What If?

One of my fondest memories of growing up in the Northwest was the Seattle Mariners’ 1995 season. According to baseball historians, the ’95 Mariners completed one of the greatest team comebacks in league history.

(I promise this is not just a post about baseball. Hang in there and keep reading.)

On August 2nd the Mariners were 13 games back of the first place Angels and were 11.5 games back as late as August 24th. If you’re not familiar with the baseball season, that’s not good.

As you probably know the M’s came all the way back and tied the Angels at the conclusion of the regular season to force a one game playoff.

The stakes were high. The winner would make the postseason, and the loser would go home.

The Mariners won that pressure packed game 9-1 behind the pitching of their ace Randy Johnson and we celebrated as if they had won the World Series!

They went on to win the divisional series against the hated New York Yankees. That series is also inspired a book entitled, Baseball’s Greatest Series: Yankees, Mariners, and the 1995 Matchup That Changed History.

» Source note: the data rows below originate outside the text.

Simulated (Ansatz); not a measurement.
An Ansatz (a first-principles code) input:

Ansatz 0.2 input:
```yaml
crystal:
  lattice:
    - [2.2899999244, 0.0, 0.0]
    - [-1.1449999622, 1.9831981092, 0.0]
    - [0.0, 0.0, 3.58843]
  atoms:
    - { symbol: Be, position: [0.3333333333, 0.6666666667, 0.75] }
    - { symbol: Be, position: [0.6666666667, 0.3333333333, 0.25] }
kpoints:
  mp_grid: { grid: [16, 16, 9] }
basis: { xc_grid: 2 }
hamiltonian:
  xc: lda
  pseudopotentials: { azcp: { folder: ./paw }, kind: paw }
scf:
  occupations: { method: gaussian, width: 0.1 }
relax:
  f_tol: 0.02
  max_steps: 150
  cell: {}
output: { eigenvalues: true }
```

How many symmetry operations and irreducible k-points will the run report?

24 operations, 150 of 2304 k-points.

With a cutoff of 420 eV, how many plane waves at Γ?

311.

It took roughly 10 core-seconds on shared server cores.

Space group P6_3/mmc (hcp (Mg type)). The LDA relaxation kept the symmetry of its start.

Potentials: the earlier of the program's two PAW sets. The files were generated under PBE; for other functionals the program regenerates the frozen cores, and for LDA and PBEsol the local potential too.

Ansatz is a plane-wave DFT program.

Eventually the magic ran out as they lost to the Cleveland Indians in the American League Championship Series.

Still the memory of being in the old, crusty, dusty Kingdome for those playoff games is one I’ll treasure for a long time.

I remember being scrunched into an uncomfortable seat with restricted viewing so I could watch my beloved Mariners defeat the Yankees in game four.

Edgar Martinez broke up a 6-6 game with a grand-slam homerun.

It was amazing. People were hugging; people were falling down in the aisles. People were dancing with joy in the concourses.

I’d never experienced anything like that before.

It makes me wonder…

What if we could build a church that offered people the same level of joy that the Seattle Mariners offered the entire Pacific Northwest?

People flooded to Mariner games at the end of that season. They suffered through traffic, expensive parking and long lines just to catch a glimpse of the magic.

They sat in a dilapidated worn out building to watch their heroes play a children’s game.

Long lines for tickets, bathrooms and below average ballpark food couldn’t keep them away.

When we celebrated Edgar’s grand slam in game four and his double in game five perfect strangers became friends and chanted, “REFUSE TO LOSE!” together.

All ages, races, socioeconomic groups were among their fans. Together they lived and died with every ball and strike.

It was beautiful. It was the Northwest, united.

What if we could build a church that elicited the same amount of passion and pride? What if we could create a place where rich and poor, black and white, old and young could hear and receive God’s Grace on a weekly basis?

What if?

That’d be pretty cool huh?

Let’s build it.

After all, like they say in the movies, if we do, people will come.